Pronounced Alix. Because it’s simpler.
This CSS file intends to warn developers about possible risks and mistakes that exist in HTML code. It can also be used to roughly evaluate a site's quality by simply including it as an external stylesheet.
When activating the stylesheet, a tip should appear beside each incriminated elements, displaying what’s going on.
This file is not a replacement to a complete tool such as aXe, Tanaguru or Tenon. It only intends to show possible weaknesses. You should obviously do some manual check by hand to know whether the code should or should not be fixed.
How to use?
Either you're using Firefox or Chrome, you're invited to install and use a11y.css's webextension — which has its own repository.
It provides some nice features not included in the main CSS file (for now), such as:
- force focus visibility;
- show lang attributes;
- check images' alternatives by displaying them;
- increase text spacings.
As a WebExtension, it also enables to:
- toggle CSS and change level on the fly,
- remember settings for each tab,
- automatically update in the background.
You can also use the form on the left sidebar to define the minimum level and language, in order to generate a custom bookmarklet. Then simply drag the green button to your bookmarks, and you're done! You're now able to use a11y.css on every page you visit by simply clicking on this bookmark.

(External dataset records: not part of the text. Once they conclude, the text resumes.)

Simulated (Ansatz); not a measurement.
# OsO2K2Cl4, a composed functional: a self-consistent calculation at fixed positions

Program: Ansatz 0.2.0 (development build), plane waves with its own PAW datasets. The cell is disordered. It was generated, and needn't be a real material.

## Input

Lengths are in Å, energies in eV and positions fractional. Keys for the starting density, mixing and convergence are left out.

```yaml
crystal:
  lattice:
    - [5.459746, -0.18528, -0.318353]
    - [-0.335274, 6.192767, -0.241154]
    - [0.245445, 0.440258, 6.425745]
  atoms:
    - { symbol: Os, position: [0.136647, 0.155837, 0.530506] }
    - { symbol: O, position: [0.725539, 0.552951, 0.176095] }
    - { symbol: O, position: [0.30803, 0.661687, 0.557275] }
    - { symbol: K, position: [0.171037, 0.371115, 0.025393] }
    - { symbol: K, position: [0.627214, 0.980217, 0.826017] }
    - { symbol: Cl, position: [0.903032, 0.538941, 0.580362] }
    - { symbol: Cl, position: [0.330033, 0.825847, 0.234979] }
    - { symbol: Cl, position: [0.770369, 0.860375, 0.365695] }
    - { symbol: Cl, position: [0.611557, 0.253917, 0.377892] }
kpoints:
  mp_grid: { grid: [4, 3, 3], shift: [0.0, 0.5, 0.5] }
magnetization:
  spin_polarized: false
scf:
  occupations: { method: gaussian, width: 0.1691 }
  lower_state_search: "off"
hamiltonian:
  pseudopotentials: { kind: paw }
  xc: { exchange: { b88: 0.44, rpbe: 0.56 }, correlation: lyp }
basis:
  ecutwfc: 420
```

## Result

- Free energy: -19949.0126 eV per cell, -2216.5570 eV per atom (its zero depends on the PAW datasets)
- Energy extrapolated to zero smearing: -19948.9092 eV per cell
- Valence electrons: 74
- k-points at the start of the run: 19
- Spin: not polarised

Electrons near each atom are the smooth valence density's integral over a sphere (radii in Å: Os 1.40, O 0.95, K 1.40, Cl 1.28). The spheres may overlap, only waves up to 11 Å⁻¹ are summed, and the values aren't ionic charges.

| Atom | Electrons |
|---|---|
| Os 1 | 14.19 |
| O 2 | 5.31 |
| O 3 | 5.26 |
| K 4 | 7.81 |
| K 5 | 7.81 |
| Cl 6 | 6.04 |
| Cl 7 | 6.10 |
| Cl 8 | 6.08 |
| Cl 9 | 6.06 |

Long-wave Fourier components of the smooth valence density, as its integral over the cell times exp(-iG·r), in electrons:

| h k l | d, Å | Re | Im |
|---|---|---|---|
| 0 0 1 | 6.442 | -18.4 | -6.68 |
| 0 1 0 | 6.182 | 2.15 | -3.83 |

The main caveat consists of CSP HTTP headers blocking unsafe / external script — mostly due to browsers bugs and inconsistencies. But many CORS policies might prevent a bookmarklet from working…
But also note that the bookmarklet might take a couple of seconds to load since it basically injects the
a11y.css stylesheet within the DOM of the page you're browsing. It might be a bit slow at first because it is being downloaded from GitHub, but it's the price to pay to keep it up-to-date.